Muchomo — traditional Uganda dish

Muchomo

Uganda cubed skewer Serves 61 h
Photo: Mavi Yıldız Restoran Cumalıkızık Bursa · Pexels · source

Uganda's signature stick meat: fist-sized chunks of goat, beef, pork or chicken impaled on long wooden skewers and roasted leaning around open charcoal fires, then hawked through bus windows at highway stops like Namawojjolo on the Kampala–Jinja road. It is classically paired with gonja (roasted plantain) on its own stick, and its name shares the Bantu root 'to roast' with East Africa's nyama choma.

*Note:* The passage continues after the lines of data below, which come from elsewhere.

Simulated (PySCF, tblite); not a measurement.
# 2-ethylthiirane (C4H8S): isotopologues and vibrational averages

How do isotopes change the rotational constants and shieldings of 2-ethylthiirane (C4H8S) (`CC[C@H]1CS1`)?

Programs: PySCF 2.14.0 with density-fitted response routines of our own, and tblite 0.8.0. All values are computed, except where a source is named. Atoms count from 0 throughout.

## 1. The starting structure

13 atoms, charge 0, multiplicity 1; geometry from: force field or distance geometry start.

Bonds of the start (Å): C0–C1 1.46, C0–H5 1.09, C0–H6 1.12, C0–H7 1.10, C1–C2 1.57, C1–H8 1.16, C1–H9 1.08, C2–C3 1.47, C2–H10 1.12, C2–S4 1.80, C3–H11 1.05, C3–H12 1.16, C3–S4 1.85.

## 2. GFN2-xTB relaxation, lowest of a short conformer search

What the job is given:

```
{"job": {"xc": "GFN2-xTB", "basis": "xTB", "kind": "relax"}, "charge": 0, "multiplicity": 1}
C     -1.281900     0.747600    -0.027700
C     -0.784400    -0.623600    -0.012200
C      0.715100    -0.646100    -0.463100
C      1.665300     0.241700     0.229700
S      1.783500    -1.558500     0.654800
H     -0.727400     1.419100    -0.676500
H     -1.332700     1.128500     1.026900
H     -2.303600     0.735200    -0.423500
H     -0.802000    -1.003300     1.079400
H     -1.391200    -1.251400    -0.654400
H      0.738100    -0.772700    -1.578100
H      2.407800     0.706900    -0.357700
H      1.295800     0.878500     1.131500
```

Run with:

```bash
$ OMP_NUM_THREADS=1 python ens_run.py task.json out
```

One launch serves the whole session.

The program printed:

Also known as: mchomo, muchomo wa mbuzi, roadside muchomo, Ugandan meat on sticks

Watch it made

Video source: Chef Josh Omusiisisiisi (YouTube)

Ingredients

Serves 6 · 1 h
  • 1.2 kg goat leg and shoulder (or beef/pork), fist-size 5 cm chunks
  • 2 tsp salt
  • 1 tbsp grated ginger and 3 garlic cloves (optional, many stalls use salt alone)
  • 1 tbsp oil
  • 4 gonja (sweet plantains), unpeeled
  • 2 tomatoes, 1 onion, 1 chili and lime, for kachumbari

How to make it

  1. 1

    Rub the goat chunks with salt (plus ginger-garlic and oil if using) and spear them onto long, sturdy sticks, 4-5 chunks each.

  2. 2

    Prop the skewers leaning over the coals rather than directly above — Ugandan roadside muchomo roasts slowly at the fire's shoulder.

  3. 3

    Cook 35-45 minutes, rotating the sticks every 8-10 minutes, until the chunks are deep brown and firm right through; muchomo is served well done, never pink.

  4. 4

    Throw the gonja on the grill for the last 15 minutes until the skins blacken and the inside steams sweet.

  5. 5

    Slice tomato, onion and chili with lime into kachumbari and serve everything off the stick.

Pro tip: The lean-away angle is the trick: direct high heat blackens fist-size chunks raw at the core, while the slow lean cooks them through to the Ugandan standard.